CIT Group (commercial and consumer finance) runs a campaign that asks us to "C It grow ...".
While this sort of wordplay has been around as long as advertising, it seems particularly relevant now that brand slogans have lost their power to inform and excite. These days, taglines seem appended to brand names out of habit, because "that's what everyone else does".
With anagrams and word play, there's a way for marketers to make their brand names and advertising messages stand out again; until enough companies use the same tactic and we are overwhelmed with their cleverness.
Makes us wonder about the future. Of course, TRW laid claim to that some twenty years ago by borrowing the T, R and W from the word "tomorrow". OMORO?
Just got back from a couple of dazzling hours at the NY Auto Show. These shows are all overwhelming, but the auto show takes the prize.
Now as a company, we don’t do any work in the car business, but it sure is fertile ground for extremely interesting marketing work. Outside of the car show itself, I tend to think of car marketing as a never ending supply of pretty television ads replete with requisite shots of cars moving quickly through the great outdoors.
When you go to the car show, however, the whole picture changes. Right there on display is the bulk of the manufacturer’s product line. This is a pure brand experience. Not only do you witness the innovation (or lack of innovation) in the design, but you immediately are exposed to and influenced by the public’s response as well. The result is that you very quickly form an opinion about “who’s hot and who’s not” and once established, it is difficult to shake this opinion.
A few of observations:
Cadillac’s rebirth is complete – in two years, they have been able to completely and convincingly re-create one of the biggest car brands in the world. It is extraordinary to see
Mountain Dew ads
I was walking to the office from a meeting this afternoon and I saw a group of the new Volvo S40s near Astor Place. They were there on the last stop of a nation-wide tour to promote the new line and its wagon cousin the V50. Needless to say I stopped to talk with one of the drivers and to hear a little about the new line.
Volvo is doing some really interesting stuff from a marketing perspective. In fact, it seems like most car companies have put some more fuel in their marketing tanks recently. Obviously these new cars are an effort to get away from the safety conscious soccer mom crowd which has traditionally been drawn to the brand and to get some of the spendy Gen X/Y crowd. The ads -- subtly co-marketed with Xbox -- are probably a little too young and too rough for this crowd, but they are an intriguing departure.
Auto show next weekend. Look for many automotive posts and pictures.
Fortune-telling and the marketer's task
Looking for an example of how hard it is to market technology products in a fast changing and capricious world? How about the--until now--theoretical battle between music download and temporary music subscription?
The music download model is the one that is more familiar to us. Services like Apple's iTunes allow you to download digital music files which you then own and use as you see fit (as long as you don't share them with your friends).
Things are about to get a bit more complicated however. Cnet ran a story last week about a new technology called Janus that would enable a kind of "renting" of music files by enabling the expiration of files after a certain amount of time.

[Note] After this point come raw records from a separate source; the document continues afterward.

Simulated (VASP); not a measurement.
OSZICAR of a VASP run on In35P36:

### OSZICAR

The question then becomes: will people want to pay a little less for something that they only use temporarily? After all, music is different from videos where there is a precedent for renting media either from the video store or an online service like Netflix: people are still much more interested in keeping a "music collection".
The problem is not much of a problem for anyone except marketers at online music services (like Napster) or at device makers (like Samsung) who have to decide if and how to market the new technology. Of course, there is no way of knowing how the market will react to the service, and everyone involved must suspect that people will not want to pay for something that will eventually just disappear.
Hold the Gmail
By now you have certainly heard about Google's 1 Gig email service, Gmail. Yesterday there was some question about whether or no the whole thing was a hoax. Today the question is: is this a good idea?
CNET's Charles Cooper has an great piece today which describes Google's fairly worrisome intention to use keyword search within a users email box to serve up contextual advertising. Cooper makes the excellent point that the launch of the Gmail service is a move against Microsoft and that Redmond will be "holier than the Pope" in sticking to a hardline on privacy in its email service.
Don't Touch the Pinstripes
Apparently MLB had seen fit to allow Ricoh to advertise on the players uniforms and Commercial Alert, a non-profit group which monitors advertisers has complained to commissioner Bud Selig. The letter to Selig is quoted in the article and has a particularly stinging line of argument: "You are the trustee of a legacy. Do you really want to pass along to those who will come after us an item of tarnished and compromised commercial goods?" Ouch.
I agree that baseball players should not become billboards for consumer products. There is something disturbing and wrong about the idea. Baseball is big business and no one should be surprised when it acts like big business. But like any business, baseball also knows its customer base -- the fans -- and I would be very surprised if we see ads on any uniforms reappearing any time soon.